In one of a series of pre-trial rulings issued in Lobato v. State of Colorado last month, Denver District Court Judge Sheila A. Rappaport granted plaintiffs’ motion to exclude evidence and arguments concerning the impact of revenue restrictions imposed by the “Taxpayers Bill of Rights” (TABOR) provision of the state constitution on educational appropriations. TABOR generally ties increases in overall tax revenue to inflation and population growth, with some limited exceptions for certain categories of expenditures including some, but not all, educational expenditures. Judge Rappaport wrote that:
The Court finds that while fiscal pressure may explain why students’ rights have been violated, it has no bearing on the issue whether students’ rights have been violated. That is, Defendants cannot, as a legal matter, excuse the legislature’s failure to comply with the mandates of the Education Clause by pointing to seemingly difficult decisions.
The evidence on non-education appropriations and the effects of TABOR are distinct from students or the actual quality of the education they receive. The quality of the public school system provided to students must stand or fall on its own. The quality of that system cannot logically be saved or enhanced by the legislature’s desire to spend money on other programs or tax credits.
In the trial that began on August 1, 2011, Plaintiffs are seeking to establish that the current state education finance system denies students the “thorough and uniform education” to which they are entitled under the State Constitution. The Colorado Supreme Court had denied defendants’ motion to dismiss the claim in a decision issued in 2009.

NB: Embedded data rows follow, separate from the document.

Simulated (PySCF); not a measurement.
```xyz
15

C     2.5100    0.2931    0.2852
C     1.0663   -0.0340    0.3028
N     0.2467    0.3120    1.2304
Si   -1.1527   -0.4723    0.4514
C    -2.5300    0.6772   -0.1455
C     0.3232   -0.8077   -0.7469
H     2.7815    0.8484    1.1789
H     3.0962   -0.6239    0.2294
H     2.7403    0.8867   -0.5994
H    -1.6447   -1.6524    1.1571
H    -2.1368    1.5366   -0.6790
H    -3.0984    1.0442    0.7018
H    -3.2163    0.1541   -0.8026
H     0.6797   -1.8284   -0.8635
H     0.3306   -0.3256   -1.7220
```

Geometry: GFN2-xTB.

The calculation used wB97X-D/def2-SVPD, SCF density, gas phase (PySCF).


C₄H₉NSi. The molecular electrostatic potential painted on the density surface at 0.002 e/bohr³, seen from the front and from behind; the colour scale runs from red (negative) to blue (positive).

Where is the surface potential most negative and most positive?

In its pre-trial rulings, the Court also denied Defendants’ request to require plaintiffs to prove their allegations beyond a reasonable doubt, and held under the standards-based education system adopted by the state, “educational opportunity is defined in part by statutorily mandated academic content standards and measured by student achievement or qualitative outcomes.” Therefore, qualitative outcomes may be considered, as one factor, in determining whether the Defendants have met their constitutional duty.